INTERVIEW: Beginnings of a transformation, democracy protests bring down Mubarak

By Ryan Nobles - bio | email
Posted by Terry Alexander - email

RICHMOND, VA (WWBT) - The world continues to watch as the future of the largest Arabic country in the world remains in doubt. Today Egypt's President Hosni Mubarak finally relinquished power and has left the capitol. This is what it looks like there in the country right now. The next few days could have a critical impact on the rest the Arab world. Dr. Joshua Walker is professor at the University of Richmond and an expert on international affairs. Dr. Walker, thank you for being here.

Dr. Joshua Walker:
Thank you so much for having me.

Ryan Nobles: First, from what you can tell, and maybe no one really knows the answer to this question, but who is in power in Egypt right now?

Dr. Joshua Walker:
It's hard to tell what individual leader is in power right now, but it seems pretty clear that the Egyptian military has taken over here and Egypt's military has an interesting delicate balance between trying to show it's part of the protest in terms of being with the Egyptian people and trying to maintain rule of order and what we saw just today in terms of Mubarak leaving seems to have the hand print of the military all over it.

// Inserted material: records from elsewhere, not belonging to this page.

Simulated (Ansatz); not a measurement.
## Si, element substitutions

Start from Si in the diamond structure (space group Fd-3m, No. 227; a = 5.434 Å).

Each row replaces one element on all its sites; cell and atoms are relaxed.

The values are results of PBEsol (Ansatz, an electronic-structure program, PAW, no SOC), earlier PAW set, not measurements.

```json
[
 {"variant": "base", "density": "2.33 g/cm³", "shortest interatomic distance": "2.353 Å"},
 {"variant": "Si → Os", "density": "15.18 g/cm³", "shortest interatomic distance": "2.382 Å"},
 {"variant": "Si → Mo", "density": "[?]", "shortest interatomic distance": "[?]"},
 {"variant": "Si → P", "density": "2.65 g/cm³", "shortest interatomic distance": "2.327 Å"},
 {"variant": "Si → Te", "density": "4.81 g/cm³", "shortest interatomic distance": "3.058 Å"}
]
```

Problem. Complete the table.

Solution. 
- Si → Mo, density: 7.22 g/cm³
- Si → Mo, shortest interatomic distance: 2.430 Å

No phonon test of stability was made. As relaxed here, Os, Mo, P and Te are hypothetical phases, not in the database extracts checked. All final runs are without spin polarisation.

Ryan Nobles: It seems that the world has embraced this revolution that is seems "of the people." is it more complex than that? Is this a genuine effort by people just fighting for democracy or are they fighting for something else?

Dr. Joshua Walker:
I think every revolution is probably more, complex, but I think in terms of tag line, the entire international community, with the exception of specific states, Israel not as excited about what they're seeing and a lot of other Arab regimes not excited, but the U.S. president has jumped on board, a lot of world leaders jump on board and it seems clear the revolution has painted as a genuine work. The question is how do we work from that to an actual workable state?

Ryan Nobles: The Obama administration is very concerned about this transition of power. How could this new leader, whoever it may be, really complicate or make things easier for the United States government in terms of their relationship with the Middle East?

Dr. Joshua Walker:
I think what's going to watch is exactly how the Muslim Brotherhood plays into the story. Is it going to have a large disproportionate influence in terms of ideology which will complicate our interests in the region, or will they keep the peace that's been there between Israel and Egypt? I think the Egypt military is in charge will somebody who's moderate who will work with the U.S. but also work with the Egyptians to figure out how they can continue to express their legitimate interests in the region.

Ryan Nobles: Do you foresee some sort of theocracy in charge here or a legitimate democracy that we're accustomed to here in the U.S.

Dr. Joshua Walker:
I don't see an Iran but not also an America happening over night. It took us over 125 years to get here and all we can do is wish the best for the Egyptian people but today is a momentous day for sure.

Ryan Nobles: Incredible insight. Thank you for being here.

Dr. Joshua Walker:
Thank you.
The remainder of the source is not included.